Occupy Museums as Public Pedagogy and Justice Work


  • Tal Berry
  • Noah Fischer
  • Alyssa Greenberg University of Illinois at Chicago
  • Arthur Polendo


For Occupy Museums, the mainstream art museum is an informal learning space, in which social, cultural and economic hierarchies are perpetuated by powerful individuals and corporations and absorbed by the public.  Museums privilege elite patrons and corporations, whose financing for exhibitions and programs has filled in the significant gaps left by severe cuts in public funding.  By resisting unionization efforts and relying on low-wage precarious labor, museums perpetuate labor injustices.  By furthering dominant narratives of art history and presenting an overwhelmingly white male artistic canon, museums reinforce social and cultural hierarchy.

This interview is organized into themed sections.  First, by exposing how museums teach visitors, Occupy Museums exposes invisible power imbalances and hierarchies.  Next, through interventions at institutions such as MoMA that promote public access to museums and collaboration, Occupy Museums hacks into this problematic museum pedagogy of strict hierarchy and passive learning.  Finally, Occupy Museums proposes an alternative museum pedagogy based on their own practices that promotes social justice.

Author Biographies

Tal Berry

Tal Beery is an artist, educator, and organizer based in Brooklyn and Sullivan County, New York. His current projects include Eco Practicum (with Eugenia Manwelyan), DebtFair (with Occupy Museums), and Yes Lab (with the Yes Men).


Noah Fischer

Noah Fischer is a Brooklyn-based artist.  His exhibitions have explored technological, political, and social progress by way of lo-tech electrical sound/light installations and assembly lines.  Since 2011, Fischer's art and life activities have merged with the culture and energy and aim of the global protest movement, from which he initiated Occupy Subways and Occupy Museums.
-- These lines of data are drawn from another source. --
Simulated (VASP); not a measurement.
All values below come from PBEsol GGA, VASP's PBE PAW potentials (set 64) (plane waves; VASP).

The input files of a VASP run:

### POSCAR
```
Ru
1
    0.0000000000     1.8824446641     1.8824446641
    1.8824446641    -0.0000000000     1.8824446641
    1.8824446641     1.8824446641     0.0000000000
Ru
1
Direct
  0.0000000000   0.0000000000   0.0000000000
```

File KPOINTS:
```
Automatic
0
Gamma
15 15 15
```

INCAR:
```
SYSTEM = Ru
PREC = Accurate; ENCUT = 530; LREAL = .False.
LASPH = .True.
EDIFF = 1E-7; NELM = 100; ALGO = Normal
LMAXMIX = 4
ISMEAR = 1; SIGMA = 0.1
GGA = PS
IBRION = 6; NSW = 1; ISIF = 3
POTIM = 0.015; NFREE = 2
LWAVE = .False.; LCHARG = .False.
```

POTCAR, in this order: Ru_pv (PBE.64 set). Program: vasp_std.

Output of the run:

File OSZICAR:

Alyssa Greenberg, University of Illinois at Chicago

Alyssa Greenberg is a doctoral student in the Department of Art History at the University of Illinois at Chicago. She works at the Jane Addams Hull-House Museum as an education assistant, and her research interests include museum pedagogy and the museum as a site of activism.

Arthur Polendo

Arthur Polendo is an artist who lives and works in New York City.  He has exhibited in the United States and France and has taught a variety of college-level art courses for over 9 years. Polendo earned his Ph.D. degree in Fine Arts and Critical Studies, conferred by Texas Tech University in 2011. Polendo oversaw construction of Occupy Wall Street’s Slotbot, a 14-foot tall movable robot that was included in NYC’s 2011 Halloween Village Parade. Polendo is also a member of Occupy Museums.